In Stephen Crane’s “The Open Boat,” Sherwood Anderson’s “Winesburg, Ohio,” and Eugene O’Neill’s “The Hairy Ape,” all three authors locate their characters in a deterministic universe where they are left to struggle with the unpredictable and seemingly indifferent whims of their social and physical environments. The authors and the narrators remain curiously neutral, taking a naturalistic view of the characters and their conditions and apparently avoiding any effort to elicit the reader’s empathy or judgment. Rather, Crane, Anderson, and O’Neill are simply observing and reporting, albeit fictively, what they believe to be true: namely, that humans are governed by instincts and drives to seek belonging, but the task of achieving psychic and social integration is often inhibited by the uncontrollable forces of nature, both human and environmental.

“The Open Boat,” “Winesburg, Ohio,” and “The Hairy Ape” are not happy stories that involve confronting challenges and resolving them successfully. Rather, these are desperate tales in which people struggle with various forms of isolation. In Crane’s short story, the crew members band together in a “subtle brotherhood” that warms each man (Crane 1725). Despite this, they are unable to battle the singular force of the sea. The physical environment is ruthless, isolating them from any assistance and from a happy resolution. The waves “were most wrongfully and barbarously abrupt and tall…each…a problem in small boat navigation” (Crane 1722). Even when the men crest one strong wave, they “discover that there is another behind it just as important….” and just as impersonally uncaring (Crane 1722).  At the end of the story, when the men have jumped ship, the correspondent learns an important lesson about nature’s determinism: she does not favor any one man; a wave “whirled [the correspondent] out of this small deadly current” (Crane 1737), but the sea claimed other victims. The correspondent, as he is being swept along, contemplates this lesson, reflecting that “an individual must consider his own death to be the final phenomenon of nature” (Crane 1737).

In Anderson’s “Winesburg, Ohio,” a set of related short stories allows the author to present a series of characters from the fictional town of Winesburg; they are linked only to the extent that they are all, ironically, isolated from one another and a greater sense of community. All of them are coping, in some way and to varying degrees of success, with processes of aging and reflecting upon their unfulfilled dreams. The old man in “The Book of the Grotesques” reflects that all the people he has ever known have become “a long procession of figures,” (para. 7) who have become “grotesques” (para. 7) by the truths to which they have been exposed in life. The narrator in “The Book of Grotesques” conveys the hopeless but inarguable message that many people are worn down by the experiences that they confront in life. He observes that “the moment one of the people took one of the truths to himself, called it his truth, and tried to live his life by it, he became a grotesque and the truth he embraced became a falsehood” (para. 14). While this observation may seem fatalistic, many people who have lived long enough might be willing to concede that there is at least a small grain of truth in this philosophy.

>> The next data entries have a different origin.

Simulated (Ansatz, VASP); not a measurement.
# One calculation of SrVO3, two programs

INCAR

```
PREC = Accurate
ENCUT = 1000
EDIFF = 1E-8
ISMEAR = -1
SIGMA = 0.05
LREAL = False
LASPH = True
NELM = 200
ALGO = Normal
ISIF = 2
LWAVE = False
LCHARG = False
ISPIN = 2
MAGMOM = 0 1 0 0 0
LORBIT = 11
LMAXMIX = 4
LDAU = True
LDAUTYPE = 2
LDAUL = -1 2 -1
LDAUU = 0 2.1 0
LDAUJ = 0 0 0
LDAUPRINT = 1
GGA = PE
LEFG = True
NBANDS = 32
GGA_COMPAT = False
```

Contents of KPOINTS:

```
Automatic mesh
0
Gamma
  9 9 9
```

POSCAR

It is in O’Neill’s “The Hairy Ape,” however, that the sense of isolation and naturalistic fatalism is most evident. Compared to Crane’s and Anderson’s works, “The Hairy Ape” is certainly the bleakest of the three. Yank, who has been obsessed with experiencing a sense of belonging throughout the play, loses his grip on reality and sanity as he realizes that he never really fits in with other people or surroundings. O’Neill’s naturalism is blatant, and his attitude about humanity is rather dismal. O’Neill does not merely put Yank in touch with his base and primitive self; he all but converts Yank into a beast by guiding him to the primates’ cage at the zoo. Yank can only experience the empathy and identification that he has yearned for so deeply by offering that empathy to the ape. As Yank begins to talk to the ape, the stage directions indicate that “YANK begins to talk in a friendly confidential tone, half-mockingly, but with a deep undercurrent of sympathy” (Scene 8, ll. 5-6). The sympathy soon turns into “genuine admiration”  (Scene 8, l. 10), but then Yank becomes so lost in his own misery that the ape senses his rage and restlessness, and responds in kind. The gorilla crushes Yank cruelly, throwing him to the ground, where Yank dies. It is not only the finality of the death that makes this tale the bleakest; rather, it is that Yank was not able to experience any profound understanding of his condition or, more importantly, how to change his situation. He allowed himself to be completely subjected to his environment, rather than making his environment his subject.

“The Open Boat,” “Winesburg, Ohio,” and “The Hairy Ape” are all bleak stories that convey an attitude of naturalistic determinism that is so rigid it borders on the utterly fatalistic. Crane, Anderson, and O’Neill all seem to contend that humans are almost entirely subject to their conditions, circumstances, and environments. The correspondent in Crane’s “The Open Boat” and the old man in Anderson’s “Winesburg, Ohio,” however, are able to wring some small lesson, even if it’s almost too late, from their ordeals and observations. By contrast, in “The Hairy Ape” there is no such psychological transformation. Man is completely subject to his circumstances, seemingly born into bad luck and fated to die with bad luck and poor insight into himself and others. The sense of isolation among the characters, and that which is provoked in the reader, is profound. The authors do not, however, rescue the reader from that solitary sense of despair by offering a neat ending. It is up to the reader to discern the lessons buried in the grim stories and to apply them in his or her own life.

Works Cited

Anderson, Sherwood. “Winesburg, Ohio.” Retrieved April 1, 2007 from http://www.bartleby.com/156/

Crane, Stephen. “The Open Boat.” In The Norton Anthology of American Literature, Shorter  Sixth Edition. Ed. Nina Baym. 1721-1738. New York: W.W. Norton, 2003.